Android N Encryption AH 2-1

Android N Improves Boot Functions For Encrypted Devices

April 4, 2016 - Written By Justin Diaz

Although device encryption, default or not, isn’t something which has been offered natively within Android devices for ages, it’s now a useful feature to have if you prefer a little more security and privacy on your smartphone or tablet in the event of a lost or stolen device. The only issue with encrypted devices is that they can take a little while to decrypt and this can potentially cause issues for users who have to deal with random reboots. The act of a random reboot is something which no user can readily protect themselves from, hence the nature of it being random, and the unfortunate fact is that it does happen once in a while. The reboot itself is not generally the problem for an encrypted device, but rather the results of alarms, notifications and the like not working until the device is done decrypting.

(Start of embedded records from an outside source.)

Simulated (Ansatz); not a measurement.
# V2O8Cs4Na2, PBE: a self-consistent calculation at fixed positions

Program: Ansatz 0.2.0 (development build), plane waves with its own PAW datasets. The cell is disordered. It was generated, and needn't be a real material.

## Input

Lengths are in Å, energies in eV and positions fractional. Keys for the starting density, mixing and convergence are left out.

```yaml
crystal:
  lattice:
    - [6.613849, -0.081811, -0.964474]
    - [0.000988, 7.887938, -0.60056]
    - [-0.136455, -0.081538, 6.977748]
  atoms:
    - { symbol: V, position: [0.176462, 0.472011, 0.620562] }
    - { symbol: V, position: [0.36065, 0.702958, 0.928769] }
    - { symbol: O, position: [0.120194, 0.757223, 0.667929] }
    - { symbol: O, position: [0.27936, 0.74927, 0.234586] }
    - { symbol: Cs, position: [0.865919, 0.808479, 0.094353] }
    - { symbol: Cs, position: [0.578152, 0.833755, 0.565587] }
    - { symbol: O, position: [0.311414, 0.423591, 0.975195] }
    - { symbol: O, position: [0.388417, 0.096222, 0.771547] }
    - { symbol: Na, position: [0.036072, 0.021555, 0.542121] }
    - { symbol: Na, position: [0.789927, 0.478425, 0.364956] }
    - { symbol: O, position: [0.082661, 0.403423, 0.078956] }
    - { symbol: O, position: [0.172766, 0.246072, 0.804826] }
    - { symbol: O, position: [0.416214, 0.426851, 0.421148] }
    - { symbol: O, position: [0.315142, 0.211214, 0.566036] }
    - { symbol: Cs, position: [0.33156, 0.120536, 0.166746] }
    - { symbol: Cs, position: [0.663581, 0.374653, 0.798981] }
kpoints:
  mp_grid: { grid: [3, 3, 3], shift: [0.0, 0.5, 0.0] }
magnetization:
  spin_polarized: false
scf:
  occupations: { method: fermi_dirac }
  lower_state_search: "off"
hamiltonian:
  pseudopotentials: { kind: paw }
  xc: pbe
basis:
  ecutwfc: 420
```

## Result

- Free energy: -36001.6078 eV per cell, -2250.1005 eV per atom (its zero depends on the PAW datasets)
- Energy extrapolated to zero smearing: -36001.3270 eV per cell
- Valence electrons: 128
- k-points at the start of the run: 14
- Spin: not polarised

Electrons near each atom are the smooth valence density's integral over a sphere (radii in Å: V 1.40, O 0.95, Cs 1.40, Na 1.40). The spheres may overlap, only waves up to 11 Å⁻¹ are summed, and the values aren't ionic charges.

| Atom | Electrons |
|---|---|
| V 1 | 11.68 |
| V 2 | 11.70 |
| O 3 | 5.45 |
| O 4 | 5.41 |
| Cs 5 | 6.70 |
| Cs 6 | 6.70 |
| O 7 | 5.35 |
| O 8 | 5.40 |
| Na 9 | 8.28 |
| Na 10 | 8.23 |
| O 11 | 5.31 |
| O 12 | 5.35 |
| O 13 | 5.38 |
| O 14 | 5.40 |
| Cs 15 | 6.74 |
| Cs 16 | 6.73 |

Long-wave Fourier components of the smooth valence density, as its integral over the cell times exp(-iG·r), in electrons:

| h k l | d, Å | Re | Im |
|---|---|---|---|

If you’re someone who relies on alarms to get up in the morning and the phone reboots randomly, you could miss your alarm, or you may miss an important phone call you’ve been waiting on. With Android N, Google is introducing a new feature of the OS called Direct Boot, and while this isn’t something which users will generally be interacting with very often, in the off chance that a device does reboot on a user, Direct Boot will allow apps like alarms to function while also allowing notifications for emails, voice calls, and other apps come through during the decryption process so they aren’t missed.

Google also notes that accessibility services will be available during the decryption process after reboots, so for users that need them they won’t be left without them. Although this may sound like a great under the hood function of Android N, it won’t necessarily allow limited access in this restricted mode for every application out of the box. Developers will have to enable the functionality within their apps, by first setting the app to broadcast a LOCKED_BOOT_COMPLETED intent, which will then allow the system to receive the broadcast and make the limited amount of data available to users before the device is fully unlocked. Which app data is accessible during this process is also set by the developer.